Story By: Nii Okpoti Odamtten / Muhammad Faisal Mustapha…
In a reflective assessment of Ghana’s recent economic innovation drive, a former Director of the National Entrepreneurship and Innovation Programme (NEIP), Joseph Osei Oppong-Brenya, has credited former President Nana Addo Dankwa Akufo-Addo with fundamentally reshaping the country’s entrepreneurial ecosystem through the establishment and expansion of NEIP.
Speaking at the Youth in Modern Entrepreneurship programme organised by the India-Ghana Chamber of Commerce, Mr. Oppong-Brenya positioned NEIP as one of the most consequential public sector interventions in Ghana’s contemporary economic development agenda.
He described the programme as a “structural turning point” in state led entrepreneurship support, designed to move beyond rhetoric into practical, scalable interventions for job creation and enterprise development.
According to him, NEIP, launched in July 2017, was conceptualised as the government’s flagship entrepreneurship engine, intended to provide coordinated support for startups and emerging businesses across the country.
He noted that the initiative deliberately expanded its reach to include youth, women entrepreneurs, persons with disabilities (PWDs), head porters popularly known as kayayei, students, and even prison inmates, reflecting what he called an “inclusive development philosophy.”
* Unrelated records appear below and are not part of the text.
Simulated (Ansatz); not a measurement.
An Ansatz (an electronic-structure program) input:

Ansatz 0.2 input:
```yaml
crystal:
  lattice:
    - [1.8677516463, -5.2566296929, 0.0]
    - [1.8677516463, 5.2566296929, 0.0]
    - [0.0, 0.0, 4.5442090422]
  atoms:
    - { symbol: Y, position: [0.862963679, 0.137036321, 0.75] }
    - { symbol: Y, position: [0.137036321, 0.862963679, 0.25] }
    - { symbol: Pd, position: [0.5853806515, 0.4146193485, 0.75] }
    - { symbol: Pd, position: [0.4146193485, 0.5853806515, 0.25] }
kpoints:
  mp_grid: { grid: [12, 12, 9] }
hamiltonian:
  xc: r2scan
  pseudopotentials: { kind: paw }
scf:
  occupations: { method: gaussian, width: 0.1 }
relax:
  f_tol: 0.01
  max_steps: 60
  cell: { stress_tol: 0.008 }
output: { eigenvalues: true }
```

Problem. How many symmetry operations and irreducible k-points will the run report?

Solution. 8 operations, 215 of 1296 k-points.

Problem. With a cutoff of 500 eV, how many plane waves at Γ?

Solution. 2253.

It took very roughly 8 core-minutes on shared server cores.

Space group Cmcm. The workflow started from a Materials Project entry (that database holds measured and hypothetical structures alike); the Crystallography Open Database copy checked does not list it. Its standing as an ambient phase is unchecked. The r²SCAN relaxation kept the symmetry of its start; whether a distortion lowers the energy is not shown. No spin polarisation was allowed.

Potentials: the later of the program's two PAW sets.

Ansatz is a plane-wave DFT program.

“The idea was not just to create businesses, but to democratise access to opportunity,” he said, underscoring the programme’s focus on broad based participation in the economy.
By the close of 2023, Mr. Oppong-Brenya disclosed that NEIP had supported approximately 15,000 startups, contributing to the creation of more than 103,000 jobs nationwide, a milestone he described as evidence of the programme’s tangible economic footprint.
He argued that these outcomes had helped reposition Ghana within West Africa’s emerging innovation landscape, particularly in youth led enterprise development and small business acceleration.
“NEIP proved that with the right structure, young people are not a problem to be solved they are solutions waiting to be activated,” he remarked.
He further highlighted a series of flagship interventions rolled out under the programme, including the Students Entrepreneurship Initiative, the Presidential Empowerment Programme for Persons with Disabilities, the Kayayei Empowerment Programme, Entrepreneurship for Restoration targeting prison inmates, Youth in Innovative Agriculture, the Presidential Business Support Programme, and Hubs Acceleration Grants.
These interventions, he said, were designed not merely as financial lifelines but as integrated support systems combining skills training, mentorship, market access, and capital infusion.
“Entrepreneurship is not charity. It is capacity building with economic returns,” he emphasized.
Mr. Oppong-Brenya maintained that thousands of beneficiaries had transitioned from informal survival activities into structured enterprises, contributing to local employment generation and community level economic stability.
He noted that the programme’s impact extended beyond urban centres into rural and peri urban areas, where access to formal economic opportunities had historically been limited.
Calling for policy continuity, he urged successive governments and stakeholders to protect and deepen the gains of NEIP, stressing that sustainable entrepreneurship development depends on ecosystem strengthening rather than isolated funding interventions.
“The future is not in one off grants. It is in building ecosystems that allow ideas to survive, scale, and compete globally,” he stated.
He concluded that NEIP’s model offers a replicable framework for inclusive economic transformation, demonstrating how targeted government intervention can catalyse innovation, expand employment, and drive long term national growth.